Shakespeare’s First Anne October 29, 2012
Author: Beach Combing | in : Modern , trackbackEarlier this year we publicised that famous inventor of the compass, Flavio Gioia, who never, in fact, existed. Today, we offer a parallel tale from English literature: the story of Shakespeare’s first love. We refer here not to that hated appendage, Anne Hathaway, who married the bard after he got her pregnant and eventually got a second-best bed in his will in return, a sure sign of spite. Rather we are here interested in Anne Whatley. In the Episcopal Register at Worcester under 27 November, 1582 there is the following sentence: item eodem supradicto die similes emanavit licencia inter Willielmum Shaxpere et Annam Whateley de Temple Grafton’ ‘And on the same day a [marriage] license was also given between William Shaxpere and Anne Whateley.’

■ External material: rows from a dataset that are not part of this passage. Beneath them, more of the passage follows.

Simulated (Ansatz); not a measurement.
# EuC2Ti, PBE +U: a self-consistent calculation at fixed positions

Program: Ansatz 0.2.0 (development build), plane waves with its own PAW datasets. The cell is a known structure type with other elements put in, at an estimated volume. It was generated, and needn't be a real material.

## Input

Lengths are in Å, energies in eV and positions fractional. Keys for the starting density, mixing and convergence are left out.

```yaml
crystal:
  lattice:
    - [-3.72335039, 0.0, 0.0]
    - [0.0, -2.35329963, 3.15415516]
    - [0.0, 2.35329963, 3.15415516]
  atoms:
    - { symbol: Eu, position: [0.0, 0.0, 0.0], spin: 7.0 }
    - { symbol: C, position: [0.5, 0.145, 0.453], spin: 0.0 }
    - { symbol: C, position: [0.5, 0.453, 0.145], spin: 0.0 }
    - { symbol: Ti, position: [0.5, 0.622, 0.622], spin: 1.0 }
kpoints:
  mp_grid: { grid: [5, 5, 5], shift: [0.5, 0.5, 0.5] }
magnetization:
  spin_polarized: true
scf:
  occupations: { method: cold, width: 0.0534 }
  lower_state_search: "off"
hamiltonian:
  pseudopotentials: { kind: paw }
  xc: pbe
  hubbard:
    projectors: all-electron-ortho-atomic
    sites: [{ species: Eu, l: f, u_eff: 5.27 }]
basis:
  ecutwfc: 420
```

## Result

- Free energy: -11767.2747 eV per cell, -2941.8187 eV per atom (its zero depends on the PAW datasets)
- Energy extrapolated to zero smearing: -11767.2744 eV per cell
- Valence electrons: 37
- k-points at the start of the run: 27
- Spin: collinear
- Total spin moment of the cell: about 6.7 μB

It is pretty exciting stuff because here we seem to see William Shakespeare about to get married at eighteen to one Anne Whateley from/of Temple Grafton, a village a few miles to the west of Stratford-upon-Avon. Then, on the very next day, in the same Episcopal Register comes the marriage bond and Shakespeare goes and marries the pregnant Anne Hathaway instead!
We give only an extract here from that long document. In several lines of Latin we learn the names of the notary, the name of the two bond holders, and the fact that this was given in the reign of Elizabeth ‘Dei gratia Angli Franc. [!] et Hiberniae Reginae fidei defensor’. Then comes the shock, in the English section:
‘The condition of this obligation is such that if hereafter there shall not appear any lawful let or impediment by reason of any precontract, consanguinity, affinity or by any other lawful means whatsoever, but that William Shagspere on the one party and Anne Hathwey of Stratford in the diocese of Worcester, maiden, may lawfully solemnize matrimony together, and in the same afterwards remain and continue like man and wife according unto the laws in that behalf provided…
The horror! On one day Shakespeare is contracted to marry ‘Anne Whately’ (a common surname in the Worcester area) then the next he is marrying ‘Anne Hathwey’, the woman who, in fact, became his wife and who was already carrying the unborn Susanna. Historians have understandably crawled all over this. Anne Whateley was the love Shakespeare could never own, whereas Anne Hathaway was the inconvenient ex, who incidentally gets a lot of unchivalrous stick from the fans of ‘the first Anne’. The Hathaways must have stepped in and forced Shakespeare to the altar when news got out about the other Anne and the impending marriage: forget shotguns, this was a rapier marriage.
By 1939, though, the historians had ceded the ground to the fantasists. In that year William Ross in his The Story of Anne Whateley and William Shaxpere described how Anne W, a nun, had actually written William’s works. She also wrote some of Spencer’s, Marlowe’s and Raleigh’s poems. In fact, she single-handedly pioneered the sonnet in English. A friend of Ross even came up with a portrait of Anne by Sofonisba Anguissola, which heads this post: it is more usually attributed to Giovanni Antonio Boltraffio and it is of a man, but anyway…
There is, of course, a more economical version of history. Anne Whateley was most probably just a dopey scribe’s version of Anne Hathaway. The two surnames are practically anagrams and the scribe in question may simply have got his letters mixed up: note some of the damage done to ‘Shakespeare’ in the register. And yes, Whateley is a common surname in the Worcester area, but that makes it all the more likely that the scribe assimilated an unfamiliar surname to one he knew. Then ‘Whateley’ appears in a record of a marriage license, far less important than the marriage bond. One can almost imagine one of Shakespeare’s sureties pointing out the error and being told, ‘we’ll get it right tomorrow!’ As to Temple Grafton, perhaps this is where they got married… (another post another day)
And the much abused Anne Hathaway? Well, the chances are that she had plenty of rivals, but that her pregnancy sealed the deal. Did Shakespeare love her? Why, on earth, not? There is no real proof to the contrary and their may even be a punning sonnet dedicated to her. And the second-best bed left in the will to Anne H? Perhaps this was just nostalgia: a place where the couple had spent many happy hours… Shakespeare’s odious slight becomes a last gesture of signal affection.